Recently I posted the following image on my Facebook feed:
In response, a fellow I’ll call Hugh wrote,
What’s the source? In the recent Asimov Memorial debate there was a moment somewhat reminiscent of this alleged quote, but it was Tyson acting as a moderating and asking a question for clarification.
Tyson: “So that’s evidence that empty space is not nothing?”
Krauss: “No, there’s evidence that empty space is energy, not that it’s nothing.”
Not quite the same. I think that meme is a distorted cheap shot that doesn’t help the cause of reasonable religion.
I replied, “Even if it’s true, you don’t see the irony in Tyson being the target of a cheap shot?”
Hugh replied: “I think Tyson is great. I also can’t stand the trend of pooh-poohing science in contemporary Christian apologetics.”
You just observed the crucial mistake that motivates me writing this post, but first I’ll finish the narrative.
Since I was willing to grant the meme might have played fast and loose with the facts for comedic effect, I quickly researched the words and found a carm.org post that cites Tyson saying exactly what the image has him saying.
Nothing is not nothing. Nothing is something. That’s how a cosmos can be spawned from the void — a profound idea conveyed in A Universe From Nothing that unsettles some yet enlightens others. Meanwhile, it’s just another day on the job for physicist Lawrence Krauss.
Not being content, however, to trust a mere Christian apologetics site with so grave a matter as the threat this meme posed to Science Itself ™, I dug deeper and found a ‘neutral’ citation of Tyson saying those exact words at the Barnes & Noble page for Krauss’s book.
So I wrote to Hugh, thus:
It’s hardly a (new) ‘trend’ for Catholic thought to jeer at and dethrone cultural idols. I like Tyson, too, but the meme is funny, and hardly pooh-poohing science, unless by science you mean your favorite popular author or mogul. Which is basically what the average person means by “science”.
Indeed, recall Hugh’s key protest: “I think Tyson is great. I also can’t stand the trend of pooh-poohing science in contemporary Christian apologetics.”
His argument appears to be the following:
1. I admire a certain scientist.
2. Some Christians don’t.
3. Therefore, contemporary Christian apologetics mocks and undermines science.

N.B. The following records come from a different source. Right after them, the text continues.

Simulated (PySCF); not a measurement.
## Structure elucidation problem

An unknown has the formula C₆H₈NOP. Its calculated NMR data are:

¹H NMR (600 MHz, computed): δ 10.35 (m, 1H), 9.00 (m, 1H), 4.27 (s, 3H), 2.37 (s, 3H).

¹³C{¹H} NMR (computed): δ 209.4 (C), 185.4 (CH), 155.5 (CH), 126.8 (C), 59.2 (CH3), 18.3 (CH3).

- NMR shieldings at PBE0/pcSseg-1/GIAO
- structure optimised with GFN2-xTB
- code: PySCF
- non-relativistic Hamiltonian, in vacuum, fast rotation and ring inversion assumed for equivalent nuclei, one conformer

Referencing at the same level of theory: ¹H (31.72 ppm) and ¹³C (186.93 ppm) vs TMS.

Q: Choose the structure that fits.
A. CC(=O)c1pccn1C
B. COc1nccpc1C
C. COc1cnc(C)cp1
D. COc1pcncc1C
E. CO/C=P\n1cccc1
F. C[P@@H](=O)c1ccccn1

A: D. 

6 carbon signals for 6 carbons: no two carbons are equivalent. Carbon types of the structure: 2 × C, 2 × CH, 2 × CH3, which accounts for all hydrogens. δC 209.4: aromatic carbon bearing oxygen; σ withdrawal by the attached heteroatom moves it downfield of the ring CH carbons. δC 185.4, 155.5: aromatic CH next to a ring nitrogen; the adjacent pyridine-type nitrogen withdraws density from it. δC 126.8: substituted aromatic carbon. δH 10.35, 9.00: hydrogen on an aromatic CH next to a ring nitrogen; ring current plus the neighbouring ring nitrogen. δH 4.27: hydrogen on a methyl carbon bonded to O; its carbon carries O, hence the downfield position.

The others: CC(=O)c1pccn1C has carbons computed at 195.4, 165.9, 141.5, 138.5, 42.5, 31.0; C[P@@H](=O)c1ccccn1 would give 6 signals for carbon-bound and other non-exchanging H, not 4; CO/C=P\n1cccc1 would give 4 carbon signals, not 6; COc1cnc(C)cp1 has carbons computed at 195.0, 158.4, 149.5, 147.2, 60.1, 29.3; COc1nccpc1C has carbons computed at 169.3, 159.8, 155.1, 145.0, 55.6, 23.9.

The error is a common one. By identifying one’s respect for science with its most charming or eloquent practitioners, one is compelled to treat any criticism of the latter with criticism of the former. Indeed, Hugh wrote the following at the thread for the image itself, and linked once more to the 2013 Asimov Memorial Debate:
It seems to me that instead of trying to understand the discourse that Krauss and others are engaged in, many apologists are content with obtuseness, perhaps actually thinking that they’re being clever and scoring points. It’s embarrassing.
I provided evidence that Tyson said those exact words. Who’s being obtuse? Re-defining terms to make an argument easier for oneself appears to be exactly what Krauss and Tyson are doing. It’s not like the notion of “nothing” has changed since they got their doctorates. Pointing out how poor many scientists are as philosophers is not undermining science. Quite the opposite.
I want to close by noting that I believe Hugh is a Christian as well as a scientist, so I understand how he might be emotionally invested in this issue. Nonetheless, in this case he is embodying a pervasive and very damaging error in our culture, namely, the idea that being critical of particular scientists is both an intellectual and perhaps even a moral sin.